Today, Jesus teaches us "Do to others whatever you would have them do to you." It's the golden rule, something we've all heard before, but not something we often live. When someone wrongs us, we want justice. If someone hurt our good name, we want the perpetrator to pay for it. We want vengeance. If someone scratched our car, we want them to pay for it. Or if someone borrowed money from us, we want every penny back. Yet, when we borrow more money than we can return or hurt someone's good name, we want forgiveness. We want mercy and lenience, not justice.
Jesus tells an excellent parable about this. There's a servant who owes his master a lot of money. When the master sees that the servant can't pay back his debt, he is kind and merciful and forgives the debts of the servant. However, the servant then goes and finds those who him a much smaller amount. He abuses and threatens these people, demanding that they pay up. He has this double standard of mercy where he can receive mercy while denying it to others.
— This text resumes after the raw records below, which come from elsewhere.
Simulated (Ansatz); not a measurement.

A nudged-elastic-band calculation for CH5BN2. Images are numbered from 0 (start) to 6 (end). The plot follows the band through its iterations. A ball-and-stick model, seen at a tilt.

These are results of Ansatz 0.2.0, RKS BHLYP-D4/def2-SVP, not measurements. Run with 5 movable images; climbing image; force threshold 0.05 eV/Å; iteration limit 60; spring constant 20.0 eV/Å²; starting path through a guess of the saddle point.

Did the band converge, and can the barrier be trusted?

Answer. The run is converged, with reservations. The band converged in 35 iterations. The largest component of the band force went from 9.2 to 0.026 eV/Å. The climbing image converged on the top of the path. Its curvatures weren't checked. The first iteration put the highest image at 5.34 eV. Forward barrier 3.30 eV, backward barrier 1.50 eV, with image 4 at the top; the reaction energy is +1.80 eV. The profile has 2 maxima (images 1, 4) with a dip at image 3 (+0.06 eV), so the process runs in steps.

The parable makes it clear that not doing to others whatever you would have them do to you threatens your salvation. The parable concludes that the servant is delivered to the jailers until he pays the whole debt. Jesus admonishes us "So also my heavenly Father will do to every one of you, if you do not forgive your brother from your heart" (Mt. 18:25).
Our salvation is not won by faith alone. Salvation cannot be had apart from grace and faith, but works of mercy are an essential ingredient. But how can this be? Heaven is beyond the power of every human person. There is no act that we could do on our own to merit an eternal reward. Eternal life can only be given as a free gift from God; it is not a payment for something that is due to us.
As Catholics, we maintain that our salvation is by grace alone through faith and works. As I've said before, God freely bestows His grace by uniting Himself to the inner most being of ourselves and stamping us with his image. This is God's grace: it is the transformation of our interior life to conform us to the life of Jesus. By God's grace we begin to know and love God like Jesus knows and loves his Father. This can happen to such a degree that St. Paul says of himself, "it is no longer I who live, but it is Christ who lives in me" (Gal 2:20).
This is one of my favorite quotes from Scripture because it succinctly proclaims the radical good news of the Gospel. By virtue of the graces that come to us in Baptism, Jesus lives and reigns in us. We are transformed from our old ways of sin and death into a divine life. We live now in the power of the Spirit no longer performing merely human acts of virtue, but divine acts. My brothers and sisters, we have the power to live like God.
When we keep this in mind, we can see our salvation is won by both grace and good works. If I do the work on my own, I might not deserve an eternal reward, but if it is Christ who works in me, then our Father will richly reward us. We have "become partakers in the divine nature" (2 Pt. 1:3). This is what God's grace accomplishes by stamping us with His own image: it makes us to share in the very being of God. It is obvious that I could not do that on my own, but it is also obvious that an act done out of our participation in the Divine nature is cries out for a super natural reward.
But often we choose not to act out of divine life given to us as a gift. When God shows us great mercy, we fail to show others mercy. We fail to do onto others as we would have them do onto us. That's why the gate to Heaven is narrow, but the gate which leads to destruction is wide and broad. Those are sobering words from Jesus, but keep in mind the good news. Jesus has given you the power to be children of God in your baptism, and every day you come before the altar to receive Holy Communion He renews that grace in you. Therefore, approach God in confidence, knowing that whenever you encounter the temptation to be selfish or are afraid of doing what's right and pleasing in the sight of God, our God is here to save.